Measuring the pH of soil / soilless runoff
How to test the pH of your soil mix
Measuring the pH of soil is just as important as with hydro applications, but few people know how to test soil pH to see if it is within the optimum range for growing robust healthy plants. Here I will try to explain my method of testing any soil / soilless mix, enabling me to spot any problems and correct them if necessary.
Firstly, wait till your soil has dried out and is due for its next watering schedule. Then take some plain water that you usually water your garden with, and adjust the pH to 7.0. You must make sure that you know the exact pH of the water going into your soil, and the neutral 7.0 is best, but anywhere from 6.5 – 7.0 will suffice.
Then place your pot into a bowl of some sort to catch the runoff water, and then start to water your soil slowly (with your pH- corrected plain water) till the water starts to drip from the bottom. It’s the first drops of water that will give you the best reading of your soil, so make sure to water slowly till you see the first droplets. Then remove the pot from the bowl to eliminate excess water entering the bowl. Then perform the pH test on the runoff and compare it too your initial test.
The results of the runoff test will likely be lower than your starting value of 7.0. If this is the case, a small drop of 0.5 pH to 6.5 pH (example) would be ok and your soil needs no further alterations at the moment. But that’s not to say that it won’t need any future tests at all, just not at this time.
[Editor’s note: It may be beneficial to obtain an initial sample, as well as a ‘full flush’ sample in seperate bowls. In addition, test several plants in the garden just to verify your results]
What if the pH is off?
If your results prove to have dropped considerably, say to around 5.5 (which can happen in late stages of flowering), you will need to add some lime into your soil to help buffer the pH back up again.
Remove the first inch or so of soil, taking care not to damage any roots whilst performing this task. Then sprinkle the lime into the pot, nice and evenly at a rate of 1 teaspoon (5 ml) of lime per gallon of soil. Then replace the soil you removed earlier, and saturate the soil good to wash in the lime.

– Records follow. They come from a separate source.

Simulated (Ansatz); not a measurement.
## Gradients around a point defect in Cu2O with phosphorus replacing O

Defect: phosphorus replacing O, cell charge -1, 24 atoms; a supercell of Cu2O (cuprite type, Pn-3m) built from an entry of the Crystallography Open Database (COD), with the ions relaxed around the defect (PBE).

Do the same test next time your plants need watering just to check that everything is fine, if more lime needs to be added then just repeat the process again till you reach close to 6.5 – 7.0 with the runoff.
Ensuring that your pH is correct should be done throughout the life cycle; this will help eliminate any nutrient lockout that may occur. I recommend doing this once a month just to keep the PH in check, and you should never have a problem with deficiencies caused by pH lockout.